Thursday, January 30th, 2014

The 2014 Winter Olympics in Sochi are almost upon us, and it’s safe to say that the overwhelming feeling for outsiders is one of trepidation. That the Winter Games will take place in an area usually designated geographically as “sub-tropical” is but humorous; that they will be located within a region where Russia has been struggling since the fall of the Soviet Union with violent local independence movements is a much more serious proposition. And the violent groups that will want to disrupt the Olympics were clever in sowing such fear by their twin attacks around Christmas in the near-by (by Russian standards) city of Volgograd, which killed a combined total of 34 people.
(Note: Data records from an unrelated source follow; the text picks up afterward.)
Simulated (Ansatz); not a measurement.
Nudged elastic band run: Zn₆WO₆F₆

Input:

The Dutch are no slouches when it comes to winter sports, so there will be a sizeable contingent from the Netherlands at the Sochi games, together with an official visit by King Willem Alexander and Queen Máxima, Premier Mark Rutte and other high officials. Will those representatives be safe there? The newspaper Trouw tries to set its readers’ fears at ease today with an article entitled The Netherlands will keep a close eye on Sochi security.

The author (uncredited; from the Dutch press agency ANP) hardly aids his/her own cause with a column-heading that reads “Possible attacks.” Still, what’s notable here is not what the Netherlands is doing, but the listing of some of the security provisions some other nations will be taking.

  • The Americans: They have posted two Navy ships just offshore in the Black Sea – the better to start evacuating American citizens should things start to go haywire onshore.
  • The French: They are actually sending special anti-terror police along to guard their athletes. And not just one variety, but two: the GIGN, “specialized in ending hostage situations” (OK, that’s a relief), and the RAID*, “an elite corps of the national police.”

Sadly, once you read about those steps the Americans and French are taking, the corresponding Dutch measures cannot help but strike you as rather inadequate. They include an official warning from the Ministry of Foreign Affairs that everyone needs to be careful:

. . . it turns out that possible attacks in Russia, above all in city centers and South Russia, must be taken into account. You are advised when traveling in Russia to be extra-vigilant, above all at locations such as bus- and train stations, airfields or when traveling with public transport.

Oh, and if you do get into trouble, the Dutch Embassy will be open 24/7! Of course, that is way off in Moscow; but there will also be a “consular window” available at the Holland Heineken House there in Sochi.

Don’t worry, it goes on, “[c]alamity plans have been coordinated and scenarios worked out.” So if there is violence at the Winter Olympics, the Dutch government will at least be able rather easily to imagine what is happening!

The point? Is it that the Netherlands – and every other country sending substantial numbers of its athletes to the Games, for that matter – should emulate French or American practice and send along, in effect, para-military bodyguards? No, it’s that things have reached the point – resulting from the ill-considered (and almost certainly corrupt) decision to put the 2014 Winter Games here in the first place – that such worries are arising at all.

* A brilliant acronym, you’ll surely agree! It actually stands for Recherche, d’Assistance, d’Intervention et de Dissuasion – Investigation, Assistance, Intervention and Dissuasion.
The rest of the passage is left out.